Over my ongoing personal and professional journeys through life, I am continually confronted by anecdotes from clients, friends, colleagues, and strangers who can easily identify one or more moments of abuse in their life stories. What this teaches me is the message that we live in a world with victims of abuse behind more doors than perhaps we may realise.
Yet similarly, as the stories are shared, there is another message outstanding to me: a sense of isolation. A sense that they are alone. A sense that if they tell anyone about the abuse they will not be believed.
And studies show that this is not completely imagined. Research into abuse myths for example helps us to identify that social perceptions of what is ‘right’ and ‘wrong’ is tainted by misunderstandings and frankly incorrect information. Yet these myths are not only part of social thinking which can cause society to be unable to hear the victim, it causes the victim to question their own experience.
And if we don’t stop and question these messages, where does this lead in terms of our own relationship with our bodies; with what our lives are meaningful for?
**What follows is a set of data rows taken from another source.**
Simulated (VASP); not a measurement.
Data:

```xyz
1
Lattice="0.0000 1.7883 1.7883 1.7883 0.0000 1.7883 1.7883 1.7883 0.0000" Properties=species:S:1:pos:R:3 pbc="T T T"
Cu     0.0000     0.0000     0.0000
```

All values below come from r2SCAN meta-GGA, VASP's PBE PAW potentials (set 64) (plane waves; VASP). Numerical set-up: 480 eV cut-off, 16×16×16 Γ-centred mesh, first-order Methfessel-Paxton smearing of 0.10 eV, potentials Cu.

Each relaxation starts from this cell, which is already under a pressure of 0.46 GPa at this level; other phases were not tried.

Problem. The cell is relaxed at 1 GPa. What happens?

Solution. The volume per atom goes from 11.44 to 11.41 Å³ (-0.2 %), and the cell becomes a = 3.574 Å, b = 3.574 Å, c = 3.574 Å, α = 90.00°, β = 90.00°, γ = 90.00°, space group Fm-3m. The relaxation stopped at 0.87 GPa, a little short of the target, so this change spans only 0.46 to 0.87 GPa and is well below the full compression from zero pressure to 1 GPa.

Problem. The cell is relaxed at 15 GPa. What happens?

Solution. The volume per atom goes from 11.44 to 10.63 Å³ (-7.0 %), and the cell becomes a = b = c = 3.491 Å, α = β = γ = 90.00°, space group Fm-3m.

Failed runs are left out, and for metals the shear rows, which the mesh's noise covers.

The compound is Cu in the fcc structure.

I give the example of a women’s body in this article as I write here for International Women’s Day 2021, yet the same can and should be identified as a real prospect for people of all genders, ages, sexualities, and backgrounds.
No matter what other people may try to use you for, no matter what has happened in the past, and no matter what you are scared about happening in the future… I can promise through my life experiences and extensive research that you are not alone and that talking about it can help.